Reported by Judson Lester, May 27, 2011
Steps to reproduce the problem: 1. Add a print statement to your rcfile "print('hello out there') 2. Start usher such that that rcfile will load 3. Attempt to sync with usher Expected result: Ideally: usher forks monotone and sync begins. Less ideally: usher reports somewhere, anywhere that the output "hello out there" is not the expected "beginning service" Actual result: "Received warning from usher: Cannot fork server." This is caused by server::fork checking only the first line for 'beginning service' based on the commented assumption that otherwise monotone's stderr is reporting that it failed to launch. A side effect of this is that adding -v to the monotone args will also silently crash Usher.
Comment 1 by Richard Levitte, Jun 1, 2011
This issue has really been around for some time, just not addressed before now. I just has a look at the code, and I believe it should be possible to remove all the code that looks for "beginning service", and instead add some code in server::connect that loops around sock::connect as long as the monotone server that was just forked is still up. Something like that... I'll experiment a bit and see what I can come up with.

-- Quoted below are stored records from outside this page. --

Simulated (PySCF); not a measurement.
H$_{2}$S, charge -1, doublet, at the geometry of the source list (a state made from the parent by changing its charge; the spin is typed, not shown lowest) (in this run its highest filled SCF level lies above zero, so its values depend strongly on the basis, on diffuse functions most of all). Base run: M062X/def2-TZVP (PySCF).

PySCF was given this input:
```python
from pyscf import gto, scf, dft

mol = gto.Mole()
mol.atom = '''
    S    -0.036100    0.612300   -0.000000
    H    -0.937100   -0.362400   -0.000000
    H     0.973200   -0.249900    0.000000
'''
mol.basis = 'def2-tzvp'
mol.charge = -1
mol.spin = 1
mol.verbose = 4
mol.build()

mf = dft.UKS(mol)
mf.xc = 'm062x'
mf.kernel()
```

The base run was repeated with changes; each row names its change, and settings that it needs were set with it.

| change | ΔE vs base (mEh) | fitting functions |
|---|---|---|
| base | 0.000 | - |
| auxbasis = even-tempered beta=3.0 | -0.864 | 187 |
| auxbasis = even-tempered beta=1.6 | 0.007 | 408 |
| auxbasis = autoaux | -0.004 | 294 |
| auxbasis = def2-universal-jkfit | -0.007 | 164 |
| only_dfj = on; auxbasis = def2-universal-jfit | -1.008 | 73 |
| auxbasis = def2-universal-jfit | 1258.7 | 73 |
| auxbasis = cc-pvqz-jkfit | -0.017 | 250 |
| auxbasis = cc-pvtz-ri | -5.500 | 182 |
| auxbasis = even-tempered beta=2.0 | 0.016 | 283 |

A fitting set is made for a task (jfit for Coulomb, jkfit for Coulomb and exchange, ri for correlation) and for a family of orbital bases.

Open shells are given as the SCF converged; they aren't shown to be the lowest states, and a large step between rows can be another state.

Comment 2 by Richard Levitte, Jun 1, 2011
I'd suggest trying on revision 1336ca3b4c1b316eeeec33f333f7506dcc40a858 and see if that makes life better...
Comment 3 by Thomas Keller, Jun 5, 2011
This works fine for me with "-v" enabled, though I get a different problem here (not sure if this is related or not, it might also be something OSX specific): If I kill and start a specific server instance through the admin interface shortly after another, the admin interface hangs and usher issues two times Could not initialize admin port: cannot bind to address: Address already in use If I debug with gdb into usher, I only get back #0 0x00007fff85064e52 in select$DARWIN_EXTSN () #1 0x000000010001f157 in main (argc=2, argv=0x7fff5fbff730) at src/usher.cc:160 and if I continue and break a little later, I get #0 0x00007fff8509ee72 in accept () #1 0x000000010001e092 in sock::accept (this=<value temporarily unavailable, due to optimizations>) at src/sock.cc:52 #2 0x000000010001f565 in main (argc=2, argv=0x7fff5fbff730) at src/usher.cc:170 The temporary solution for me is now to add a little time frame between the stop and the restart. 2 seconds helped in my case.
Comment 4 by Richard Levitte, Jun 5, 2011
Thomas, that sounds like a different issue... what happens is that administrator::reload_conffile is called (it calls administrator::initialize, which gives you that error message), and as far as I can tell from the source, that only happens when usher gets a SIGHUP.